Within the Snoqualmie Valley, there are four local ballot measures on the Nov. 8 ballot, most of them related to fire protection services and all of them named Proposition 1.
The measures affect nearly every city in the Valley:
The merger of Fire Districts 10 and 38 in the Eastside Regional Fire Authority’s proposal will be voted on by residents in Carnation and unincorporated areas of North Bend and Snoqualmie;
The M&O levy proposed by Fall City Fire will affect future operations in Fire Protection District 27;
The city of Snoqualmie’s Proposition 1 needs voter approval to expand public safety staffing levels in the city; and
The city of Duvall’s Proposition 1 has three components, improvements to Big Rock Ballfield, increasing the city’s IT budget, and increasing funding for a school resource officer. The city of Duvall also has an advisory vote on the ballot, asking residents whether the city should allow the sale, possession or discharge of any consumer fireworks in the city.
Record Staff have summarized the details of each Proposition this week.
Fall City Fire (District 27) Proposition 1
Measure name: Proposition No. 1 Levy of General Tax for Maintenance and Operations
Sponsoring organization: King County Fire Protection District No. 27 (Fall City Fire Department)
Anticipated cost: 44.75 cents per $1,000 of a property’s assessed valuation, or about $180 annually for a $400,000 home
Anticipated revenue: Approximately $475,000 in new revenue per year.
Projected total levy rate: Approximately $1.89 per $1,000 of assessed value, which includes the existing fire protection levy, the proposed M&O levy, and an existing small amount for paying off fire station bonds. For a $400,000 home, the total cost would be about $760 annually.
What it will do: Proposition 1 calls for a four-year levy to raise $475,000 annually for continuing fire protection services in Fire District 27, which includes Fall City and the surrounding area.
This is the second M&O levy the district, covering roughly 23 square miles between Preston, Carnation and Snoqualmie, has put before voters. The first, a three-year levy that expires in December, was put on the ballot after District 27 lost property to annexations into Sammamish and Snoqualmie.
“With the annexations, there are fewer taxpayers,” said Fall City Fire Chief Chris Connor.
To maintain department operations with 10 full-time firefighters and 17 volunteers, plus equipment maintenance and updates, the district asked voters to approve a $425,000 annual levy then.

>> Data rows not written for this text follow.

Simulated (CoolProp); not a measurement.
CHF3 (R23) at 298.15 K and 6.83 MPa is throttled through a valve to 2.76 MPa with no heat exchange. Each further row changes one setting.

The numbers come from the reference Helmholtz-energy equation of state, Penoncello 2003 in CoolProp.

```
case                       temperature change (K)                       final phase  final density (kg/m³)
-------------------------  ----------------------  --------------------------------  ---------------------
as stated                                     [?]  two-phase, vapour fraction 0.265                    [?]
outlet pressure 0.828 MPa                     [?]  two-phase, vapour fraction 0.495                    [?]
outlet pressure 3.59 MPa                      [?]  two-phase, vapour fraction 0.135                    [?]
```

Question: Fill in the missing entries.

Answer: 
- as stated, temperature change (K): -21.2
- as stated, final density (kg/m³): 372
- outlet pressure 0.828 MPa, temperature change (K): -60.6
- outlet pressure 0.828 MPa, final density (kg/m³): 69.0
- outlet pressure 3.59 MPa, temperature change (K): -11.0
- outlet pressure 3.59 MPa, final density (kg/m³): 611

The department opted for an M&O levy, instead of a lid lift, or excess levy like Snoqualmie’s Proposition 1, in hopes of protecting its funding from future prorating reductions. Excess levies in junior taxing districts such as fire protection districts, can be reduced, or prorated according to the district’s priority level, if the total combined levy rate on a property exceeds $5.90 per $1,000 of value.
Connor said although the county has established a levy of up to $1.50 (with three levies of up to 50 cents per $1,000 of value each) per $1,000 that fire districts can assess, due to prorating, “we are projecting that our levy rate next year is going to be about $1.40 per thousand.”
The department also considered a fire benefit charge, to preserve its funding, but rejected the idea as a model that wouldn’t work well in Fall City.
“There’s a lot of open space property,” Connor said, so a fire benefit charge “would concentrate the tax burden on residential properties.”
The population of the fire district is estimated at about 6,800 people. The department responds to an average of 800 to 900 calls annually.
The new levy is set at $50,000 more than the expiring one, and goes for one more year. Connor pointed out that the increase is slightly more than inflation would call for, adding “the reason for that is it better funds our apparatus replacement fund.” Also, an increase in assessed values in recent years could help offset the levy increase.
“We’re asking for more than we did last time, but the levy rate will be lower this time,” he said.
Without the levy, Connor said the department would have to look at a 20 percent cut in operations, including staff.
“Our system here of staffing, relies pretty heavily on the use of volunteers, already,” he said, but a lot of volunteers already have day jobs, which could make the day shifts more difficult to cover with the goal of having three firefighters on duty at all times.
“We are really lean, already,” he said. “When you’re really lean to begin with and you have to take a cut, it bites a lot harder.”
For more information on Proposition 1, visit http://www.king27fire.com.
Effective date: Jan. 1, 2017
Needed to pass: 60 percent or greater approval, with a voter turnout of at least 40 percent of the 2012 turnout for the presidential election.